Amazigh, the proud riders – for the vast majority of us simply known as Berbers – mostly inhabit Morocco and Algeria. Berber population can also be found in Niger, Libya, Mauritania, Tunisia, Burkina Faso and Egypt. These are the indigenous people of North Africa who live in villages and prosper well thanks to local industries, among which weaving and embroidery are very common ones.
Berbers are believed to be nomadic, but this seems to be only partly true: some of them lead a nomadic, or semi-nomadic lifestyle, others – as was said before – settle in small villages. The history of this tribe includes the fights against invaders, who strived to colonize them. But despite Roman, Arab and French invasions, Berbers were not only successful in preserving their culture but they defended their land as well. Whatever influences were imposed on them, Berbers somehow managed to keep their rituals and customs alive. The autonomy and pride of their tradition and heritage can be noticed in every aspect of life. Since Berber is the term introduced by Arabs in the 7th century, they call themselves ‘Imazighen’, which means ‘free men’ in the indigenous Tamazight language. ‘Amazigh’ is the plural of ‘Imazighen’. While foreigners tend to use the notion ‘Berber’ exclusively, for Imazighen it has purely pejorative connotations, also because of its associations with the word ‘barbarian’.

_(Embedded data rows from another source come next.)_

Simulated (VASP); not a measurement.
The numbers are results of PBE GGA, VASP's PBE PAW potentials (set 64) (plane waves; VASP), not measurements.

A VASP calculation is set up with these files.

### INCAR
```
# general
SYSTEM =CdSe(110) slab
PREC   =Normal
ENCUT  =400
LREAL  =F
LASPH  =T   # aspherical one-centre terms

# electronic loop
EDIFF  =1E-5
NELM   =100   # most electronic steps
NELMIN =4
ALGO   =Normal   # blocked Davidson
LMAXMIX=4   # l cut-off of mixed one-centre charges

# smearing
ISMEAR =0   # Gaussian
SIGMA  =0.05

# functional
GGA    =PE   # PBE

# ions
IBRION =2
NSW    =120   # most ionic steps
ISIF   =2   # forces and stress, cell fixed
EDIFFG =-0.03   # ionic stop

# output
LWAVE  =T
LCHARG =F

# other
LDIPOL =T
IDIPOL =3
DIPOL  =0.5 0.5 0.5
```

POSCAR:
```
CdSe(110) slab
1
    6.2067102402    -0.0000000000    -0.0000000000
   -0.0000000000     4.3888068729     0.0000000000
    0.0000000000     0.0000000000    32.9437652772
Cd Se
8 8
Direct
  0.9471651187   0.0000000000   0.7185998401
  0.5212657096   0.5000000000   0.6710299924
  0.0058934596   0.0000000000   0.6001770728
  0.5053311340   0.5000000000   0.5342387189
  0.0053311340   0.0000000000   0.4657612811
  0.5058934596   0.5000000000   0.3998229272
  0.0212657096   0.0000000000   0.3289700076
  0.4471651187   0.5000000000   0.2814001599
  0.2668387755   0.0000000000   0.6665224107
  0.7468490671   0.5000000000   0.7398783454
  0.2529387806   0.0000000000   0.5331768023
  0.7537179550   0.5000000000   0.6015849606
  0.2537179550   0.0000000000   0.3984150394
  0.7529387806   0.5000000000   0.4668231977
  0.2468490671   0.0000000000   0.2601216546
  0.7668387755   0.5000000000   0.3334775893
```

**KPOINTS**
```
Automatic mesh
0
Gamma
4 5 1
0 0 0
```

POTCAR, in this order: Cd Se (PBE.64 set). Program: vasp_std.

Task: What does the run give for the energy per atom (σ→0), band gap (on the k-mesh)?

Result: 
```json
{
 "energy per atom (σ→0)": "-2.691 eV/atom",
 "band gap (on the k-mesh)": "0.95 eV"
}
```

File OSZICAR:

As the natural division of family responsibilities allowed, men of Berber tribe used to provide food, while women were engaged in handicraft, which was not only for their personal use but also for sale on local bazaars. Traditionally, kilims were woven by Berber people. They had wool and cotton for their disposal, as well as plants from which they could obtain some dyes. What may come as a surprise, the rugs started to be created by Imazighen as early as in the Paleolithic era! They used natural fibers and the hand spun cloth was always named for the tribe.
Today, we can still buy a genuine Berber rug which was handmade by Berber woman, but as in the case of every product, these rugs are also mass-produced. In order to imitate the traditional Berber carpet’s distinct knot, they are of loop-pile construction. Besides, on the light background some dark specks can be noticed – and this is one more trick to make the modern versions of these rugs imitate a natural undyed Berber rug. Handmade Berbers are produced from natural materials, while modern versions use nylon, olefin fibre or wool. As for designs, on the former ones some culturally-related patterns can be found. A mixture of colors or uneven shapes (mostly stripes, but also geometrical patterns like triangles or diamonds) is typical for the latter ones.
The Atlas Mountains are inhabited by seventeenth different Berber tribes, who are known as Beni Ourain Moroccan tribe. Various Moroccan tribes are associated with slightly distinct designs, but Beni Ourain’s simple style rugs are very characteristic. These are dark lines that form uneven shapes on the cream or while background.
In the past, the practical reasons were much more important as far as the rugs are concerned. People wove carpets to make their lives easier. Indeed, rugs proved to be helpful in the climate of North Africa. While light flat-weave cloths protected from the heat of Sahara, in the mountainous areas rugs served as bedspreads or blankets. With the passing time, the aesthetic reasons started to be considered equally crucial. The designs were very symbolic and often referred to the past, passing down the customs and myths of Berber’s ancestors.
Moroccan Berber rugs would most probably charm everyone because of their simplicity of designs which by means of symbolism convey particular aspects of everyday life, as well as some history of Berber tribe.